Subject: Re: [xsl] optimization of complex XPath|
From: Michael Kay <mike@xxxxxxxxxxxx>
Date: Fri, 19 Nov 2010 09:04:30 +0000
Michael Kay Saxonica
A bit of background before I get to the question:
I have about 2 GiB of XML which contains links. These links are constructed as<link area="value" cite="numvalue"/>, and reference num elements with matching cite values,<num cite="numvalue"/>. (The area value is associated with an ancestor of the num element.) The guarantee is that an area and cite pair is unique across the entire content set.
The roughly-a-third of the content represented by that 2 GiB needs to be checked for broken links. (The other 2/3 needs to be converted from SGML, and _then_ it will need to be checked for broken links.)
The currently converted content is all in the area "decisions", I can only check links that point _to_ the area "decisions"; the internal links of the already-converted content. That makes I have about 100,000 out of the 250,000 links to check on this pass, but I will eventually have to validate all the links in the whole (5+ GiB) content set.

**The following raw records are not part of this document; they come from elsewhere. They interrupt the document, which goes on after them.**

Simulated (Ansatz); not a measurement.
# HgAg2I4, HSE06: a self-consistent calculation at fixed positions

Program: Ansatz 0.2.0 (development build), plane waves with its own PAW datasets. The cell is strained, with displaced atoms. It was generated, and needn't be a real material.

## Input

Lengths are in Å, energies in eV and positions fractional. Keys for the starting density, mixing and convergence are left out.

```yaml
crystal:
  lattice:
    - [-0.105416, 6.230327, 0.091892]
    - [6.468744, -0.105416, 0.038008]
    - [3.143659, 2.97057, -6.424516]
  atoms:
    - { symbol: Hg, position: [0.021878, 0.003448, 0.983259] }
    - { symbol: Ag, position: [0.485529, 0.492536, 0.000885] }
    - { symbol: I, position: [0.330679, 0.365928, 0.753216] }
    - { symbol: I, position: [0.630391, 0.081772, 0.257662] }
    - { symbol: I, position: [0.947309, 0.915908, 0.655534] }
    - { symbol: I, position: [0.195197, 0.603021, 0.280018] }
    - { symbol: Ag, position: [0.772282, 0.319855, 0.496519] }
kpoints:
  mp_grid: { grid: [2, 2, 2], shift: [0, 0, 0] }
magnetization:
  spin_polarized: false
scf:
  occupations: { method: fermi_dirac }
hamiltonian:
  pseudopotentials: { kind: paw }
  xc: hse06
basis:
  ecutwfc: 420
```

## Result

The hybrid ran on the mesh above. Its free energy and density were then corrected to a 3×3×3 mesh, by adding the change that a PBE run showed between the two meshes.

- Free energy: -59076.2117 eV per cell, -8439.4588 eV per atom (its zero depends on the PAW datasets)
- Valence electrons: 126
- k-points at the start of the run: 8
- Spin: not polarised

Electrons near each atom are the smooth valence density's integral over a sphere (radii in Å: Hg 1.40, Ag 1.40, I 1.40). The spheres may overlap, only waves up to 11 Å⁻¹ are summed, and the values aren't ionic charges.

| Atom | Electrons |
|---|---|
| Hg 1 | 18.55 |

I am currently using the XPath expression:
for $x in (//link[@area='decisions']/@cite) return (if ($x = (//num/@cite)) then 'good' else concat('bad cite value ',$x,'
to check the links. (I don't need to qualify the num element in //num/@cite with [ancestor::*/@area='decisions'] because all the currently converted content has an @area value of "decisions".)
This works, and dumps out out a text list of bad links (and one "good" per good link, so I can count them) but it is slow in ways that make me think it's at least O(N^2) and probably worse. Performance is reasonable on small subsets of the content but very slow on the whole of the available XML. Since I have to check the whole thing as a unit to properly test the ~two fifths of the links that refer to the decisions area, and since I will eventually have to run the check on two or three times as much content, O(N^2) is a problem; I can't say it takes a week to run the link check. (Well, I can _say_ it, but it won't meet with a pleased reception.)
How can I make this check faster?
I can run this as an XQuery via eXist, via XPath 2.0 using Saxon 9.2, or (if really necessary) some other means, and would appreciate any suggestions from the list's collective wisdom.